There weren’t a lot of books in my house when I was a child. My mother is a library-goer. She rarely reads a book more than once and has no acquisitiveness as far as books are concerned. My father has never been a reader. My brother is, but I think when we were at home he felt no need to hold on to the books he’d read. Maybe he’s different now. But me, I wanted to keep all the books I’d read, and I wanted shelves and shelves of books I felt I might want to read one day. I satisfied this urge with secondhand books. Once a month in the town where we lived, there was an antiques fair. Tucked away in the corner was a secondhand bookstall where they sold books for 10p and 20p, all sorts of beautiful, musty-smelling old books. I would come away each month with piles of everything, anything, ideally in hardback, with the occasional lovely old orange Penguin, authors I’d vaguely heard of, for that price it didn’t really matter what I bought. I still have books I bought then that I haven’t read yet. And after that, I worked in bookshops. This was still the days of the Net Book Agreement, so of course I took advantage of my 33% discount (how would I resist?), going home most weeks with two or three shiny new paperbacks, new authors, prize winners, backlist titles for authors I already loved, genres I’d not yet tried.

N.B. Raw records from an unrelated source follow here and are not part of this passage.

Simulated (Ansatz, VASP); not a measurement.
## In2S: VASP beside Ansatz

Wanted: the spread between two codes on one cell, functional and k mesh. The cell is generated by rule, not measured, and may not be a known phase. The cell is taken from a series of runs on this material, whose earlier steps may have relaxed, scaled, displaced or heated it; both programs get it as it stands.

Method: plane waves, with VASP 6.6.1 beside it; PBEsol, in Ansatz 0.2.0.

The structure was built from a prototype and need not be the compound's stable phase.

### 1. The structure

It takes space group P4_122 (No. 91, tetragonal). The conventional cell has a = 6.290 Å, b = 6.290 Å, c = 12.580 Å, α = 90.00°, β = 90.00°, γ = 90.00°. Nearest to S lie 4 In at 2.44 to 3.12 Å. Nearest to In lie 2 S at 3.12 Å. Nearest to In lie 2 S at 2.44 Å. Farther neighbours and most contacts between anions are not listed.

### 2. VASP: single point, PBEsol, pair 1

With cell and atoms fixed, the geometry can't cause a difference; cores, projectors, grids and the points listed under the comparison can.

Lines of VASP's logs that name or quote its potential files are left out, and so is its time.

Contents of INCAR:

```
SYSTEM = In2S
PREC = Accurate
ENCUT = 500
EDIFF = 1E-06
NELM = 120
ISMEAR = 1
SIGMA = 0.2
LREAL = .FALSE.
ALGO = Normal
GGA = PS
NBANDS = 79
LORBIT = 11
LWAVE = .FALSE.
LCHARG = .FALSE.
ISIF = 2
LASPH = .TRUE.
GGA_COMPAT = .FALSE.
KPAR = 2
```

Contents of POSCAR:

There’s a gap after that though. We bought a house, which needed money; we had children, who are expensive. Secondhand books don’t cost 10p anymore, and anyway, I’ve never had enough shelves to put the books I already own on. I stopped buying random books. The books I buy now, and the ones on my wishlists, these are books I plan to read. But I still want more of those others, those ‘oh, that looks interesting’ kind of books that you fill the shelves with and pick up one day. Last week I read Lolita; I must have had it since before we moved here. For sixteen years or more this book has been waiting for me to read it. It was fabulous, a revelation. Would I have bought it new from a bookshop? Probably not. Would I have borrowed it from the library? Probably not. That’s why I need to redevelop my idle secondhand book buying habits. I want more of these random books, these chance finds lying about the house. And that, lovely husband, is why I still need even more bookshelves.

Wednesday, 10 April 2013

Keepsake


There are three boxes of books lying next to my new bookshelves. They’ll be the first to go on the shelves when I’ve finished painting them. These books aren’t part of the hundreds that lie still in the attic, waiting. These aren’t new. Most of them are by Terry Pratchett, just about every book he’s written, plus a lot of extra Discworld material, maps, guides, the science of Discworld, that sort of thing. The only things missing, as far as I can see, are the three nome books and I think I know why.

These are my Uncle Michael’s books. I say ‘are’, but Michael died almost a year ago, aged not quite 65. You’d imagine then that I’d say the books were Michael’s. I’ll always think of them as being Michael’s though, the way I think of the cast iron pan I use that belonged to my grandmother as being Gran’s pan. People give you strange things sometimes as keepsakes of people who died: things you don’t even remember seeing in their houses when they were alive, things you’ll never use, jewellery you’ll never wear. Michael’s Terry Pratchett books are a perfect keepsake. They are something that I know he loved, that he and I shared a love of, and that I will use, and as I do so think of my lovely uncle.

To tell the truth, it’s odd I haven’t got them all already. I have read the majority of them and will again, but mostly from the library though. I’d pounce whenever I came across one I hadn’t already read. They’re clever, and funny, and thoughtful, and there always seems to be some new twist that the plot can be lead down to embrace some new aspect of Discworld and gently poke fun at our own world. Why don’t I already own them all? I think perhaps I when I started reading them there were already too many out there. I felt I’d never catch up with them all, and what was the point if I couldn’t have the whole set? Who knows? Perhaps fate kept me from collecting them, so my shelves could be home to Michael’s collection. (If you’re wondering, the nome books are missing because, of all the stuff that Terry Pratchett wrote, these were the ones that Michael had no time for. I have only one of them myself, because Michael was right, and one is more than enough.)

Not long ago, when Michael retired, he made himself a library, a little room with books floor to ceiling and a comfortable chair to sit in. It was something he’d been planning for a while, a quiet reading place full of books. He showed it to me with such pride, this special space, and knew that I envied him it. I cannot begin to imagine how hard it must be for Sandra to dismantle Michael’s library, made for him to grow old in, but used for so little time.

I notice Michael’s books don’t have his name in. I do write in mine, the ones I plan to keep, generally my name and the date and place I first read the book. Not in the second hand ones though. I feel books I’ve bought second hand belong in some way to the person who has first written their name, and even if there is no name they still somehow belong to some other person. I plan to write in Michael’s books. I shall write ‘from the library of Michal Byrne’. I know he’d like that.